For some reason, there's always been somewhat of a stigma attached to filing for bankruptcy. People living in Middle Tennessee or anywhere else in the nation often hesitate to use this legal option for fear of what others might think, or that they'll appear as financial failures to loved ones. If you're one of these people, you might find it surprising to learn that many financial advisers believe people who file for bankruptcy often wind up more financially stable than those who don't.
Financial crises typically develop over time. Yes, sometimes an unexpected catastrophic event occurs (loss of a job, death of a loved one, etc.) that brings sudden, substantial debt upon unsuspecting families. These families are often completely unprepared to meet such exorbitant expenses. However, more often than not, serious financial debt accumulates over time, often just trying to make ends meet for the family.
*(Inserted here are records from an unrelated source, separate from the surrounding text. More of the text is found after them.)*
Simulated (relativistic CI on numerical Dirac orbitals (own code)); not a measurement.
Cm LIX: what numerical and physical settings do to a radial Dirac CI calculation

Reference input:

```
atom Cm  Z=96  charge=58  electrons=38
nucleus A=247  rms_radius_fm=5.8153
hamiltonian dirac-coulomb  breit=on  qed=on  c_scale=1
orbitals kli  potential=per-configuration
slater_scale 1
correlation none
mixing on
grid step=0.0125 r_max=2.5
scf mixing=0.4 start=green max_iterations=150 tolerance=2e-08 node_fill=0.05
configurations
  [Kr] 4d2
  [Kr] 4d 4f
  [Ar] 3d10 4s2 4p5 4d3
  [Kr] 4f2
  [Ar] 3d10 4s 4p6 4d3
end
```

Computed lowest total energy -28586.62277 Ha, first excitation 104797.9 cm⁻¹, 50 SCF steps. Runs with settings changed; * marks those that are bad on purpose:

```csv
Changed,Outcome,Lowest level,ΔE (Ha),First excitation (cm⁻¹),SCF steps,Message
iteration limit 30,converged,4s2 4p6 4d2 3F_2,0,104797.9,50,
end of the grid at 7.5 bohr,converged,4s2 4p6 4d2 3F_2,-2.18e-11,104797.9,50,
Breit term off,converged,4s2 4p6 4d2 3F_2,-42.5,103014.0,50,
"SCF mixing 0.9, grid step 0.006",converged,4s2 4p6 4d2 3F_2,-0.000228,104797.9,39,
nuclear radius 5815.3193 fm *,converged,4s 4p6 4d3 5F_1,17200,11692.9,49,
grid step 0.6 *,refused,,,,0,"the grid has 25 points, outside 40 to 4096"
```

Things to avoid when considering bankruptcy
If you've finally decided that filing for bankruptcy provides you with the most viable option to resolve your current money problems, get life back on track and head toward a financially stable future, there are some things to be aware of and steer clear of, as you prepare to navigate the system, including the following:
- It's usually a bad idea to make very large payments to a particular creditor if you plan on filing for bankruptcy. Instead, it's best to continue to make steady, monthly payments to all creditors, if possible. Otherwise, the court could wind up suing the creditor to whom you gave a larger payment than the rest (if you file for bankruptcy) for return of the money because it's considered a preferential payment.
- New expenditures are not typically a good idea, either. In fact, the court and trustee could accuse you of fraud.
- Full disclosure is the name of the game when filing for bankruptcy. Trying to hide assets or not providing complete information will cause you unnecessary trouble.
- If you're aware that you'll receive a large sum of money in the near future, it's wisest to hold off on filing for bankruptcy, and use the funds to pay off as much of your debt as you can.
You will have bankruptcy options
Several types of bankruptcy exist, and each carries different eligibility requirements that you must fulfill in order for the chance to have the court grant your request for debt relief. Much depends on your particular financial situation -- what assets you have, how much debt you have, along with other considerations. The best option for you may be the worst for another person in Tennessee.
A bankruptcy attorney can explain all aspects of the law regarding the topic, as well as review an individual case to help determine the available options and advise you which one best suits that person's immediate financial needs and future goals.